But in 1865, when he was 29 years old, Dix became unexpectedly, critically ill. He nearly died. Though he survived, he was left bedridden for several months and became severely depressed. Ultimately, however, he came through his near-death experience to be a completely changed man for the good. He experienced a spiritual awakening that inspired him to begin writing hymns.
Dozens of his compositions appeared in song books in the late 19th and early 20th centuries. Most of them have now fallen into disuse. His most enduring work was written on reading and reflecting on the story of the announcement of the birth of Jesus to the shepherds in Luke 2:8-20. It was authored in the year of his illness, though it was not published until 1871 in a collection entitled Christmas Carols Old and New. There it was paired with the Elizabethan tune “Greensleeves,” which had come to be associated with the Christmas season centuries before. Dix had originally title his work The Manger Throne, but it became better known by its opening line: “What child is this?”
Of course, that is a rhetorical question; we all know the answer is Jesus. But the sense is very much like the query of the disciples when Jesus rebuked the wind and the sea, calming a storm with only a word: Who then is this, that even the wind and the sea obey him? (Mark 4:41). They knew that only God had that power, and so the answer is implicit in the question. But it is almost too wonderfully incomprehensible to be believed, so that they cannot actually voice it.
The same thing is true of the song: who is this child, that even the angels greet him with songs of praise? The sense of awe is magnified in the second verse (which, like most of these, I imagine many of us have never paid very much attention to):
Why lies He in such mean estate,
Where ox and ass are feeding?
Good Christian, fear: for sinners here
The silent Word is pleading.
Could it really be true that God himself has come in the flesh? But why, then, are those laudatory angelic choirs the exception not the rule? Why do they sing to shepherds rather than to kings and potentates? Why is he lying in a stable surrounded by farm animals instead of a palace attended by dignitaries?
In Jesus, the eternal Word really has come to dwell among us, revealing the glory of God, full of grace and truth (John 1:14). As the chorus exclaims, “This, this is Christ, the King/Whom shepherds guard and angels sing.” But the flipside of that is, in the incarnation, we not only see God most fully—he sees us more fully too in a way. Jesus emptied himself, pouring himself out into human form (Phil 2:6-7). He became like us with everything that includes. Jesus knows what it means to experience poverty and want. To be hungry, thirst, tired. He knows what it means to stand at the grave of a loved one and weep. He knows what it means to be tempted. He can sympathize with our weaknesses, because he suffered them himself (Heb 4:14-16).

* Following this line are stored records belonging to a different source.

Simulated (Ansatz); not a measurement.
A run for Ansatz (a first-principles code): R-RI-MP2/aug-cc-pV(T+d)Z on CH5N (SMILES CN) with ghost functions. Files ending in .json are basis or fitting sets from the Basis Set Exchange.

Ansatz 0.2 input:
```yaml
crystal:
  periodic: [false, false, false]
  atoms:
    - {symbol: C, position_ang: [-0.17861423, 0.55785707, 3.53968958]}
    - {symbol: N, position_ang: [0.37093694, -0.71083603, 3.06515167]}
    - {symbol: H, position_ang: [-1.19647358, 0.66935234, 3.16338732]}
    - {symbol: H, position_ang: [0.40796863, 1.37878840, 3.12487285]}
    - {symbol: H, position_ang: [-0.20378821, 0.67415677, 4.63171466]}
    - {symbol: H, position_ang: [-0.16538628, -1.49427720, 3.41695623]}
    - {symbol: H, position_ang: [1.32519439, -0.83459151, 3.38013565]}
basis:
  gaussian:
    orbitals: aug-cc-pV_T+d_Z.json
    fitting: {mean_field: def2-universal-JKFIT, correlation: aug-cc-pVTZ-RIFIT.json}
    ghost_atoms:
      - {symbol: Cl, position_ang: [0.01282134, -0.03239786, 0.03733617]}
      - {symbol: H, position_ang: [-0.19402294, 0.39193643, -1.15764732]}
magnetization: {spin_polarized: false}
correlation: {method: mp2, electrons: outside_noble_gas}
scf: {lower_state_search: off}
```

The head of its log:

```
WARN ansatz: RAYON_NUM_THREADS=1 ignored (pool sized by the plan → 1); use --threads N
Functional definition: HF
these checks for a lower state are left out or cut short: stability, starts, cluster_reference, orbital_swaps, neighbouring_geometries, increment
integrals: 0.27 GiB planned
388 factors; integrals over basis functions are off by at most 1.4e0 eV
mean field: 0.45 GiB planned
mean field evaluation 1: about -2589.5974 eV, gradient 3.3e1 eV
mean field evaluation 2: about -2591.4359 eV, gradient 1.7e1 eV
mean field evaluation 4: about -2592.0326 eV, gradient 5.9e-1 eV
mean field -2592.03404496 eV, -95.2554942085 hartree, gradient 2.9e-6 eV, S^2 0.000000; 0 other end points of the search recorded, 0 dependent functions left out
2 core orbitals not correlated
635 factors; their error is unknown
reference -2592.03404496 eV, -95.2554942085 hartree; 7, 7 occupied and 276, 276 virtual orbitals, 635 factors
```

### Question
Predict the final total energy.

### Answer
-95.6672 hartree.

And that humility in taking on flesh, lowering himself even to be laid in a manger, points to the ultimate humiliation of his death, even death on a cross (Phil 2:8). The chorus that follows the second verse of the song is omitted in some versions—it seems so dark for a Christmas carol!— but it’s really the whole point:
Nails, spears shall pierce him through,
the cross he bore for me, for you.
Hail, hail the Word made flesh,
the Babe, the Son of Mary.
What child is this? The God-man who entered the world, walked in it as a human being with all that entails, and died the most excruciating death imaginable for us. That is the good news for us here, where he can identify with our present distress, and hereafter, when we will identify with him as he is now. What can we do but worship him?
So bring Him incense, gold, and myrrh,
Come, peasant, king to own Him.
The King of kings salvation brings;
Let loving hearts enthrone Him.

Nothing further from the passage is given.